Filmmaker(s): Robert Schwentke

Flying at 40,000 feet in a state-of-the art aircraft that she helped design, Kyle Pratt's 6-year-old daughter Julia vanishes without a trace. Or did she? No one on the plane believes Julia was ever onboard. And now Kyle, desperate and alone, can only count on her own wits to unravel the mystery and save her daughter.

Flightplan (2005)

Oceans 2

Well, I suppose we all have to decide what it means to be a powerful or effective actress. And whether Jody is capable of delivering this. In this case, the project, at least the first half, depends on us believing her panic and resulting tenacity. I didn’t.

Set that aside.

What we have is what some call Hitchcockian, which I suppose is technically true. He didn’t invent the notion of a random soul being swept up in intrigue and both she and us being puzzled until a point where we gain control.

Most commentors are happy enough with the first part of the movie and unhappy at the second half because it just doesn’t “make sense.”

Well, it does if you approach it at the right angle. Remember a few things. It was written for Sean Penn, who is our best “folded” male actor, someone who can tell multiple stories. Also, take into account that the vehicle was designed in part by Kyle, and extend that to the movie.

See, the game here is that in the first half of these things we get a story that isn’t revealed to us as watchers. We are fooled by some mastermind. Who says that fooling stops before the end?

The movie makes a whole lot more sense if Jodie is the hijacker, that she has pulled off the perfect crime, fooling everyone on the plane (our surrogates) with that cheap stunt of parading the “lost” child before us out of the smoke and haze.
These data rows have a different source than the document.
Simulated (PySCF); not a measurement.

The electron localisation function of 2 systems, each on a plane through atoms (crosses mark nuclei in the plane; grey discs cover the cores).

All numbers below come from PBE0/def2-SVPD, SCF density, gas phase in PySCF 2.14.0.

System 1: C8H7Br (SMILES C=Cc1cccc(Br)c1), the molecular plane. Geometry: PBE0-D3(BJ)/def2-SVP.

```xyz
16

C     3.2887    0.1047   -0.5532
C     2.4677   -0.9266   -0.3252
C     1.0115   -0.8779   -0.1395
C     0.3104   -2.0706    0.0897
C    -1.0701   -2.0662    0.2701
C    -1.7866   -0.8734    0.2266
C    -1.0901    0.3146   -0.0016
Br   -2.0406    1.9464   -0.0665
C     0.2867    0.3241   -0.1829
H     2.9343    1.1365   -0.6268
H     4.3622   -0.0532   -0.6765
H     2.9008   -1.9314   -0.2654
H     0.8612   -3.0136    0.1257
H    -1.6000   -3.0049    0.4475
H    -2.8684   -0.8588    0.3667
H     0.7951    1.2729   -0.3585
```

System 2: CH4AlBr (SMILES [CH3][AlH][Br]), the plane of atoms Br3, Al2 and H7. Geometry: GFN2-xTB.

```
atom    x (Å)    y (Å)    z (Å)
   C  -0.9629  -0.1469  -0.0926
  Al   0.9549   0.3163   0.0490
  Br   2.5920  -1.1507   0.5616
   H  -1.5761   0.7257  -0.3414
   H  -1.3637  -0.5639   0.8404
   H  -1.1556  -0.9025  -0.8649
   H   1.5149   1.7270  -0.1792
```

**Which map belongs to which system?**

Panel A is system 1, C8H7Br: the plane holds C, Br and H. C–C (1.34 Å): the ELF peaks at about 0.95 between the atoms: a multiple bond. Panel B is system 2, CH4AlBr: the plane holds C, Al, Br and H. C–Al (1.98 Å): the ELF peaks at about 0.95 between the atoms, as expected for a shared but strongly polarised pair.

If you have recently seen her subsequent movie “Inside Man,” she plays a character who potentially is the brains behind the scam, but her character was cut (“too confusing”) so she has some residual, inexplicable stubs of scenes.

Think of her character spanning these two films and managing two of the greatest crimes in history — while we watch and without us knowing.

Posted in 2006

Ted’s Evaluation — 1 of 3: You can find something better to do with this part of your life.